TriviaAdvisor

TriviaAdvisor helps you find and track pub quiz nights and trivia events in your area. Think of it as a "Yelp for pub quizzes" - helping trivia enthusiasts discover new venues and keep track of their favorite quiz nights.

Repository Information

GitHub Repository: holden/trivia_advisor
Note: This project uses an underscore in its name (trivia_advisor), not a hyphen.

Features

🎯 Find trivia nights near you
📅 Track recurring events by venue
🌐 Aggregates data from multiple trivia providers
🗺️ Map integration for easy venue discovery
📱 Mobile-friendly interface

Scraper Design Pattern

🏗️ File Structure

lib/trivia_advisor/scraping/scrapers/[source_name]/
├── scraper.ex          # Main scraper module
└── venue_extractor.ex  # HTML extraction logic

🔄 Main Scraper Flow

# 1. Index Job to fetch venue list
def perform(%Oban.Job{id: job_id}) do
  # Question One: RSS feed pagination
  # Inquizition: API endpoint
  venues = fetch_venues()

  # 2. Process venues by scheduling detail jobs
  total_venues = length(venues)
  processed_venues = schedule_detail_jobs(venues)
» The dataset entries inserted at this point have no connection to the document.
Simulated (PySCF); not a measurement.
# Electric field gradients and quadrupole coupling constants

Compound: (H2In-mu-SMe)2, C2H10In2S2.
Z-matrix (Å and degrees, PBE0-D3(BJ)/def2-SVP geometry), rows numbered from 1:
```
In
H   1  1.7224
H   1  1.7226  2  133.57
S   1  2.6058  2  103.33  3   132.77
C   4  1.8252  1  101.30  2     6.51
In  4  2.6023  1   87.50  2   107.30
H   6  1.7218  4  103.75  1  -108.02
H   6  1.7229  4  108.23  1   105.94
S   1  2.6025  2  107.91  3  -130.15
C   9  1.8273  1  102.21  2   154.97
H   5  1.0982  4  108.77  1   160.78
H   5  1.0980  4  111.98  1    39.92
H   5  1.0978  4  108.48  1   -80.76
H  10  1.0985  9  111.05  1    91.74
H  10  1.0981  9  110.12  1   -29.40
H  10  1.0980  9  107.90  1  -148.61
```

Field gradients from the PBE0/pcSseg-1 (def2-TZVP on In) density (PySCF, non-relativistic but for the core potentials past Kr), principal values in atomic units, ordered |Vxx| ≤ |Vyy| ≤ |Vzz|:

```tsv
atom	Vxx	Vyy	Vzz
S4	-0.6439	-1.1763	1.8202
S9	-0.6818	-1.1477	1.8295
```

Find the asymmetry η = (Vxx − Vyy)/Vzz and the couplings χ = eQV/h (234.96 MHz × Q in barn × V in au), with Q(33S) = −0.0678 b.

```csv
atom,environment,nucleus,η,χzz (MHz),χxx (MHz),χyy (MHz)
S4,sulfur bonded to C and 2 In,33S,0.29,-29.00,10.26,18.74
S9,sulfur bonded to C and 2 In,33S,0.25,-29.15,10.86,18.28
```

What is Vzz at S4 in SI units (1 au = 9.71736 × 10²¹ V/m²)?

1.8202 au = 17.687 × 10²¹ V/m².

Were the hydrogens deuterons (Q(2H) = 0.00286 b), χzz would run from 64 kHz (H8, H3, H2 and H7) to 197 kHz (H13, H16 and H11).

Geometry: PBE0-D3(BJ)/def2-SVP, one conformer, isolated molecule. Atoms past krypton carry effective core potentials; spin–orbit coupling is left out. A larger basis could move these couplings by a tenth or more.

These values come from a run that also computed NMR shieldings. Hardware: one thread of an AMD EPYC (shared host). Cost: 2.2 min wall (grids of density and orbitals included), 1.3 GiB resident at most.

  # 3. Update Job Metadata
  JobMetadata.update_index_job(job_id, %{
    total_venues: total_venues,
    enqueued_jobs: processed_venues,
    metadata: %{
      started_at: start_time,
      completed_at: DateTime.utc_now()
    }
  })
  
  :ok
end

🏢 Venue Processing Steps

# 1. Extract Basic Venue Data
venue_data = %{
  name: extracted_data.title,
  address: extracted_data.address,
  phone: extracted_data.phone,
  website: extracted_data.website
}

# 2. Process Through VenueStore
{:ok, venue} = VenueStore.process_venue(venue_data)
# This handles:
# - Google Places API lookup
# - Country/City creation
# - Venue creation/update

# 3. Process Event
event_data = %{
  name: "#{source.name} at #{venue.name}",
  venue_id: venue.id,
  day_of_week: day,
  start_time: time,
  frequency: frequency,
  description: description,
  entry_fee_cents: parse_currency(fee_text)
}

# 4. Create/Update Event
{:ok, event} = EventStore.process_event(venue, event_data, source.id)

⚠️ Error Handling Pattern

# 1. Top-level Job error handling
def perform(%Oban.Job{id: job_id}) do
  try do
    # Main scraping logic
    :ok
  rescue
    e ->
      JobMetadata.update_error(job_id, Exception.format(:error, e, __STACKTRACE__))
      Logger.error("Scraper failed: #{Exception.message(e)}")
      {:error, e}
  end
end

# 2. Individual venue rescue
try do
  # Venue processing
rescue
  e ->
    Logger.error("Failed to process venue: #{inspect(e)}")
    nil  # Skip this venue but continue with others
end

📝 Logging Standards

# 1. Start of scrape
Logger.info("Starting #{source.name} scraper")

# 2. Venue count
Logger.info("Found #{venue_count} venues")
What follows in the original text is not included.